Guare was raised in Jackson Heights, Queens. In 1949, after his father suffered a heart attack, the family moved to Ellenville, New York, where his father’s relatives lived. Guare later found the experience idyllic. He did not regularly attend school there because the school’s daily practices did not match Catholic Church recommendations, and his father suspected communist leanings. Home study left him time to go to the movies and see the hits of the period, an influence that stayed with him. He studied at Georgetown University and the Yale School of Drama, earning an M.F.A. in Playwriting in 1962.
At Georgetown, under Donn B. Murphy’s direction, Guare’s The Toadstool Boy, about a country singer’s quest for fame, won first place in a District of Columbia one-act-play competition. His early plays were mostly comic one-acts with a taste for the absurd, including To Wally Pantoni, We Leave a Credenza and Muzeeka. Cop-Out reached Broadway in 1969. Then came The House of Blue Leaves, a domestic black comedy that premiered Off-Broadway in 1971, returned Off-Broadway at Lincoln Center in 1986, transferred to Broadway that year, and was revived on Broadway in 2011.
Guare’s later stage work ranged widely. Marco Polo Sings a Solo was produced by the Joseph Papp Public Theater/New York Shakespeare Festival in 1977. Bosoms and Neglect appeared on Broadway in 1979. His nineteenth-century America cycle, Gardenia, Lydie Breeze, and Women and Water, follows idealistic characters trying to create a utopian society. Six Degrees of Separation opened Off-Broadway at Lincoln Center Theater in 1990 and became his most widely praised and widely produced full-length play. It was made into a 1993 film starring Stockard Channing and Will Smith.
He also wrote for film and musical theater. His screenplay for Louis Malle’s Atlantic City earned him an Oscar nomination. With Mel Shapiro, he wrote the libretto for Two Gentlemen of Verona, which won the Drama Desk Award for Outstanding Book of a Musical and the Tony Award for Best Book of a Musical. He wrote the book for Sweet Smell of Success, receiving a 2002 Tony nomination, and his play A Free Man of Color was a finalist for the 2011 Pulitzer Prize for Drama.

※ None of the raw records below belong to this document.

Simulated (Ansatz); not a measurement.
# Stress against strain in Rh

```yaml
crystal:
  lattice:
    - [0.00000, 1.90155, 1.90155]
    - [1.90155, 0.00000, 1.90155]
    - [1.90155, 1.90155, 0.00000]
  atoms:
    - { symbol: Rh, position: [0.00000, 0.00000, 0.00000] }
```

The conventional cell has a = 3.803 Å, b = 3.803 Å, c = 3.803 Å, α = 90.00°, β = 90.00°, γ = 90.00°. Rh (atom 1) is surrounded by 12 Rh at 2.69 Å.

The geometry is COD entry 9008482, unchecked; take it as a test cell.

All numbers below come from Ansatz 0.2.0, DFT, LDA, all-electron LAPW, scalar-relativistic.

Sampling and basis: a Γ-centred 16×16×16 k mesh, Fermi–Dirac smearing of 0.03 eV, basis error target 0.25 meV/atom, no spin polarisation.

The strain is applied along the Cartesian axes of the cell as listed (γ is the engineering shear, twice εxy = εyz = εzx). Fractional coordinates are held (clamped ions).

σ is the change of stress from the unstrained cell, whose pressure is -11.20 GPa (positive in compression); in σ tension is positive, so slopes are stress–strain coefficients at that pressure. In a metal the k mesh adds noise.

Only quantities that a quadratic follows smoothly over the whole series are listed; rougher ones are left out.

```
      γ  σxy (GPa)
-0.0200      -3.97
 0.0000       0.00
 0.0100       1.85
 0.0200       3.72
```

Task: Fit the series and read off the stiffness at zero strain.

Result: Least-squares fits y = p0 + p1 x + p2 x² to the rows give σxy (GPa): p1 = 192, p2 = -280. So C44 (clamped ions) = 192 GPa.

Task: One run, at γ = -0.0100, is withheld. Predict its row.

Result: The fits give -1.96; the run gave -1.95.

Beyond individual works, Guare helped build places where plays could be read, argued over, and made. He was an original member of the Eugene O’Neill Theater Center in 1965, a Resident Playwright at the New York Shakespeare Festival, a council member of the Dramatists Guild, founder and Co-Executive Editor of the Lincoln Center Theater Review, co-producer of the New Plays Reading Room Series at the Lincoln Center Library for the Performing Arts, and a teacher in Yale’s playwriting department. His sentences carry because they mix comedy, unease, social performance, and human need, often in the same breath.